The ban on planting Monsanto’s GM alfalfa was instigated back in 2007, after the seed had been approved in 2005. It was taken off the market after a coalition of groups took the US Department of Agriculture (USDA) to court, saying that an Environmental Impact Statement (EIS) needed to be prepared. The groups won a temporary ban on GM alfalfa seeds, pending the preparation of an EIS by the USDA.
The Supreme Court’s ruling means that attention shifts to the USDA, which can now allow limited planting of the Roundup Ready-resistant alfalfa seed pending completion of its EIS, which would pave the way for unlimited planting.
Under the 2007 court injunction farmers already using the GM crop were permitted to continue but any further planting was halted.
Following the 7-1 ruling, Justice Samuel Alito said that the District Court’s injunction on the planting of GM alfalfa went too far.
“An injunction is a drastic and extraordinary remedy, which should not be granted as a matter of course,” he wrote.
Monsanto v. Geertson Seed Farms is the first case involving GM crops to be heard by the Supreme Court and could have wider implications for the approval process of other GM crops, such as Monsanto’s Roundup Ready sugarbeets, which have also faced opposition from environmental groups.
Members of the organic food industry, including Organic Valley, Stonyfield Farms, and the Organic Trade Association, have argued that overturning the lower courts’ decision would “irreparably harm” the organic dairy industry due to the risk of cross-contamination of conventional alfalfa crops, which are widely used in feed for organic dairy cattle.
However, the Center for Food Safety – one of the groups that sued Monsanto over the planting of GM alfalfa, has hailed the Supreme Court’s ruling as a victory – because unlimited planting cannot begin until the USDA files its report on potential environmental effects. A draft EIS report released in December found no significant effect from the seeds on the environment or human health.
Executive director of the Center for Food Safety Andrew Kimbrell said: “The ban on the crop will remain in place until a full and adequate EIS is prepared by USDA and they officially deregulate the crop. This is a year or more away according to the agency, and even then, a deregulation move may be subject to further litigation if the agency’s analysis is not adequate.”
However, Monsanto has said that the ruling allows the USDA to permit planting while the EIS is being prepared, which should enable Roundup Ready alfalfa to be used in the next planting season.

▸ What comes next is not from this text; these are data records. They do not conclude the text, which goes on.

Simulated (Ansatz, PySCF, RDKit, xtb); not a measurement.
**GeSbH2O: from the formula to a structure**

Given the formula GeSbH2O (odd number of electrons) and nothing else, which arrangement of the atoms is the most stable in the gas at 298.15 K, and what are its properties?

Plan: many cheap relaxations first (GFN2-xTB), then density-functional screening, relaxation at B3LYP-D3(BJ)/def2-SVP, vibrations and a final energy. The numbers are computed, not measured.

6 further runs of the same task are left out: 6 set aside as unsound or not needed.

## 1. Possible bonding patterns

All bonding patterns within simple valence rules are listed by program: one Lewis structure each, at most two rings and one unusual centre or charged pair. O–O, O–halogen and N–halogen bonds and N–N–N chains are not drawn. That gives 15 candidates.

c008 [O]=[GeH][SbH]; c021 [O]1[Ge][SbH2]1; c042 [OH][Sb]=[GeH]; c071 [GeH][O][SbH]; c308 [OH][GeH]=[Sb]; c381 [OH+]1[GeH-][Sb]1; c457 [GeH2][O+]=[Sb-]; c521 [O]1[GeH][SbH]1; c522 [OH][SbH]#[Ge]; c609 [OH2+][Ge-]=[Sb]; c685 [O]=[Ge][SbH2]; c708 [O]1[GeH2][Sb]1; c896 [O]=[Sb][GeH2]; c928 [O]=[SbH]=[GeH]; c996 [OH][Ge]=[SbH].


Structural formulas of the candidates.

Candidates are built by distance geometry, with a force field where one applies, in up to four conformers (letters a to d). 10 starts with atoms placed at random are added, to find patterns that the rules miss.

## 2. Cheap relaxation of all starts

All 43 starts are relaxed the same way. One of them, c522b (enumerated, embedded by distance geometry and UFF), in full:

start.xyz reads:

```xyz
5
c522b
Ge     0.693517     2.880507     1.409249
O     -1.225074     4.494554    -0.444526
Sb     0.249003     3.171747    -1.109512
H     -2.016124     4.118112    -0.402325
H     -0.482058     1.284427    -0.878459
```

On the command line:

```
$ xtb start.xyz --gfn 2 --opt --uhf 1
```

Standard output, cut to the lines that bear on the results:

Monsanto’s alfalfa business lead Steve Welker said: "This is exceptionally good news received in time for the next planting season. Farmers have been waiting to hear this for quite some time. We have Roundup Ready alfalfa seed ready to deliver and await USDA guidance on its release. Our goal is to have everything in place for growers to plant in fall 2010."
Alfalfa is the fourth most commonly grown crop in the US, after corn, soybeans and wheat, and according to Monsanto, one percent is currently Roundup Ready alfalfa.